All of lore.kernel.org
 help / color / mirror / Atom feed
From: Konrad Rzeszutek Wilk <konrad.wilk@oracle.com>
To: Andrea Arcangeli <aarcange@redhat.com>
Cc: linux-kernel@vger.kernel.org, linux-mm@kvack.org,
	Hillf Danton <dhillf@gmail.com>, Dan Smith <danms@us.ibm.com>,
	Peter Zijlstra <a.p.zijlstra@chello.nl>,
	Linus Torvalds <torvalds@linux-foundation.org>,
	Andrew Morton <akpm@linux-foundation.org>,
	Thomas Gleixner <tglx@linutronix.de>, Ingo Molnar <mingo@elte.hu>,
	Paul Turner <pjt@google.com>,
	Suresh Siddha <suresh.b.siddha@intel.com>,
	Mike Galbraith <efault@gmx.de>,
	"Paul E. McKenney" <paulmck@linux.vnet.ibm.com>,
	Lai Jiangshan <laijs@cn.fujitsu.com>,
	Bharata B Rao <bharata.rao@gmail.com>,
	Lee Schermerhorn <Lee.Schermerhorn@hp.com>,
	Rik van Riel <riel@redhat.com>,
	Johannes Weiner <hannes@cmpxchg.org>
Subject: Re: [PATCH 02/39] xen: document Xen is using an unused bit for the pagetables
Date: Fri, 30 Mar 2012 17:40:05 -0400	[thread overview]
Message-ID: <20120330214005.GC23599@phenom.dumpdata.com> (raw)
In-Reply-To: <1332783986-24195-3-git-send-email-aarcange@redhat.com>

On Mon, Mar 26, 2012 at 07:45:49PM +0200, Andrea Arcangeli wrote:
> Xen has taken over the last reserved bit available for the pagetables
> which is set through ioremap, this documents it and makes the code
> more readable.

About a year ago we redid the P2M code to ditch the major use case for this.
But there were two left over cases that I hadn't found a good solution
for that would allow us to completly eliminate the use of this bit:

1). When setting a PTE of a PFN which overlaps an E820 hole or any of the
    non-E820-RAM entries, we lookup in the P2M and find out that
    the PFN is a 1:1 and return a pte.pte | pfn << PAGE_SIZE.

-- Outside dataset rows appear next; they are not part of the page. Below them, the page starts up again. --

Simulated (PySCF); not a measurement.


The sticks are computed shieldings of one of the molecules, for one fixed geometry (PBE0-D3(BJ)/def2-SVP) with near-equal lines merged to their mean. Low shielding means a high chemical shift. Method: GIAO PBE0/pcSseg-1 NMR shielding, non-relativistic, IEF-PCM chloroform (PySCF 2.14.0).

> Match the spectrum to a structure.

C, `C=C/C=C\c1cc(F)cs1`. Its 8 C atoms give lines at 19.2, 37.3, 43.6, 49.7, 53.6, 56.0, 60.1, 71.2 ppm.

    But we also stick the _PAGE_IOMAP on it so that when the call to
    xen_pte_val is done we don't end up doing the lookup in the P2M tree
    once more and just set the pte as is.

    So this is the dance between xen_pte_val and xen_make_pte.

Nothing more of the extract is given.